Most public sector organisations have a majority of documents stored digitally and nearly all have made going paperless a priority, according to the results of a new survey.
It was carried out by iGov for Kyocera Document Solutions, taking in interviews with senior officials in 123 public sector bodies between September and October of last year.
Among the results was that 58% reported that the majority of their documents are now stored digitally and 93% identified paperless operations as a priority.
But there is a still a lot of progress to be made: 87% reported a continued reliance on paper documents, with 17% saying this amounted to a heavy reliance. In addition, two-thirds said their back office processes were inefficient.

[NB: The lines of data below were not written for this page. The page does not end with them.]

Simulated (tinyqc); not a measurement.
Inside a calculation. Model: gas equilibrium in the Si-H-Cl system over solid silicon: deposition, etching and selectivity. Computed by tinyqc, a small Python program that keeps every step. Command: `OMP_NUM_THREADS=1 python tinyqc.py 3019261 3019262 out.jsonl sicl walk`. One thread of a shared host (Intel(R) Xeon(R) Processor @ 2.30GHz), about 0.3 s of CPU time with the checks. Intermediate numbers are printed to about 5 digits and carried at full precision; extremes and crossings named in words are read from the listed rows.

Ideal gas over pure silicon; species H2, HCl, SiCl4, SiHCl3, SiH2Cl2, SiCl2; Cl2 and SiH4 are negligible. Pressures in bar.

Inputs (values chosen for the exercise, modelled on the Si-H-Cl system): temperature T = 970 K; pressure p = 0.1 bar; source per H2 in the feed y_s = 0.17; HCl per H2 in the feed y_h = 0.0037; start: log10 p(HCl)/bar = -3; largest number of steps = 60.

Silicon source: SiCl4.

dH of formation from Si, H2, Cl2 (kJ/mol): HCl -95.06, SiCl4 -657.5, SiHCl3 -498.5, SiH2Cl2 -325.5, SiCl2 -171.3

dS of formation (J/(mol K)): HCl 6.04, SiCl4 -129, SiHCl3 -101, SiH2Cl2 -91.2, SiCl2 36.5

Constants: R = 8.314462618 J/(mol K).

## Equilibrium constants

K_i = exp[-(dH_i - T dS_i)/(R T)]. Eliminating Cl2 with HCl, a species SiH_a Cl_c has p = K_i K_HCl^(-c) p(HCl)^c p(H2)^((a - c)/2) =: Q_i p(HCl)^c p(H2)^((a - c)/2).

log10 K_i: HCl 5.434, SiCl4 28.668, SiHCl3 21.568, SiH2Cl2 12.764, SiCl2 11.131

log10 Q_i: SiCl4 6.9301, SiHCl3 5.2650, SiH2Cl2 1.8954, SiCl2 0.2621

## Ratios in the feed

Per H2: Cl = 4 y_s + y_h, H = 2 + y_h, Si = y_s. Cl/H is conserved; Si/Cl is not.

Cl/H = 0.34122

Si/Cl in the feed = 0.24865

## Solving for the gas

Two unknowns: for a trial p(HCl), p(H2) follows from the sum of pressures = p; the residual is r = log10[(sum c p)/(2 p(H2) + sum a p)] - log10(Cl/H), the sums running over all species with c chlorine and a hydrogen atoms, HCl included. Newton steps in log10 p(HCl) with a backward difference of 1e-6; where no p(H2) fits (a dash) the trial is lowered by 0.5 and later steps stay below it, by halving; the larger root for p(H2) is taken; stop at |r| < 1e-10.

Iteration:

Kyocera’s UK group marketing director Joe Doyle said: “To embrace digital content management and abandon a paper led approach, the UK public sector needs to transform itself.
Additional problem
“The sector has been talking about digitisation for some time now, but even when organisations brand themselves as ‘paperless’, this often means they have scanned paper documents and dumped them on a hard drive. Rather than solving the problem of content, this moves it to the file server and creates an additional storage problem.”
Another element of the survey found that, several months after it came into force, there is a continuing preoccupation with the General Data Protection Regulation. 96% listed compliance with the GDPR as a priority for their organisation, 90% saw it as a necessary regulation to help improve data security, and 80% saw its implementation as a chance to improve the public sector’s relationship with customers.